19 KiB
ReefVM Specification
Version 1.0
Overview
The ReefVM is a stack-based bytecode virtual machine designed for the Shrimp programming language. It supports closures, tail call optimization, exception handling, variadic functions, named parameters, and Ruby-style iterators with break/continue.
Architecture
Components
- Value Stack: Operand stack for computation
- Call Stack: Call frames for function invocations
- Exception Handlers: Stack of try/catch handlers
- Scope Chain: Linked scopes for lexical variable resolution
- Program Counter (PC): Current instruction index
- Constants Pool: Immutable values and function metadata
- Native Function Registry: External functions callable from Shrimp
Execution Model
- VM loads bytecode with instructions and constants
- PC starts at instruction 0
- Each instruction is executed sequentially (unless jumps occur)
- Execution continues until HALT or end of instructions
- Final value is top of stack (or null if empty)
Value Types
All runtime values are tagged unions:
type Value =
| { type: 'null', value: null }
| { type: 'boolean', value: boolean }
| { type: 'number', value: number }
| { type: 'string', value: string }
| { type: 'array', value: Value[] }
| { type: 'dict', value: Map<string, Value> }
| { type: 'function', params: string[], defaults: Record<string, Value>,
body: number, parentScope: Scope, variadic: boolean, kwargs: boolean }
Type Coercion
toNumber: number → identity, string → parseFloat (or 0), boolean → 1/0, others → 0
toString: string → identity, number → string, boolean → string, null → "null", function → "", array → "[item, item]", dict → "{key: value, ...}"
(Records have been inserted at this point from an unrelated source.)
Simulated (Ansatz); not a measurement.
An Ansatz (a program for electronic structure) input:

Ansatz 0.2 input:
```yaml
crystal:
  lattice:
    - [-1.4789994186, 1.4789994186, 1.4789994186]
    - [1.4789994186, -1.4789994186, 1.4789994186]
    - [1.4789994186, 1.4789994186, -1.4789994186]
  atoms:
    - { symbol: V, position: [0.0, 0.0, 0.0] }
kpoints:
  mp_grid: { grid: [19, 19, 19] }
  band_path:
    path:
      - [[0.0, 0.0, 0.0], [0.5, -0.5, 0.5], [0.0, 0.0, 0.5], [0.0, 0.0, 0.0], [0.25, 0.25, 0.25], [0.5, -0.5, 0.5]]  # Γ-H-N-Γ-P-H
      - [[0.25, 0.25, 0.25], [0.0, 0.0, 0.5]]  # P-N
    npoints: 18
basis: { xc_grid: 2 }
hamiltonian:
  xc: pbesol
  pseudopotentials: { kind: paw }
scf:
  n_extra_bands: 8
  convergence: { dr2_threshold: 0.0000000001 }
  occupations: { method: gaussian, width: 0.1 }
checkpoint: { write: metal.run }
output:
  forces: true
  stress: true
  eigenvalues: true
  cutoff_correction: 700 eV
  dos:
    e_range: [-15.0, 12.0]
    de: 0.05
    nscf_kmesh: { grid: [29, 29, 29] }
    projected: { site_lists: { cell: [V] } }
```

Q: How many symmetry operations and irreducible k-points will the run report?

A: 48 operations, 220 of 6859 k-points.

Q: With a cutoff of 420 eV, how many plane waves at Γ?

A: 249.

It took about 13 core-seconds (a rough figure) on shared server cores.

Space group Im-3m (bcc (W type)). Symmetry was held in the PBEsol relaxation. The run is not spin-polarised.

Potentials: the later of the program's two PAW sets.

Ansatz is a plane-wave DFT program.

isTrue: Only null and false are falsy. Everything else (including 0, "", empty arrays, empty dicts) is truthy.
Bytecode Format
type Bytecode = {
instructions: Instruction[]
constants: Constant[]
}
type Instruction = {
op: OpCode
operand?: number | string
}
type Constant =
| Value
| { type: 'function_def', params: string[], defaults: Record<string, number>,
body: number, variadic: boolean, kwargs: boolean }
Scope Chain
Variables are resolved through a linked scope chain:
class Scope {
locals: Map<string, Value>;
parent?: Scope;
}
Variable Resolution (LOAD):
- Check current scope's locals
- If not found, recursively check parent
- If not found anywhere, throw error
Variable Assignment (STORE):
- If variable exists in current scope, update it
- Else if variable exists in any parent scope, update it there
- Else create new variable in current scope
This implements "assign to outermost scope where defined" semantics.
Call Frames
type CallFrame = {
returnAddress: number // Where to resume after RETURN
returnScope: Scope // Scope to restore after RETURN
isBreakTarget: boolean // Can be targeted by BREAK
}
Exception Handlers
type ExceptionHandler = {
catchAddress: number // Where to jump on exception
finallyAddress?: number // Where to jump for finally block (always runs)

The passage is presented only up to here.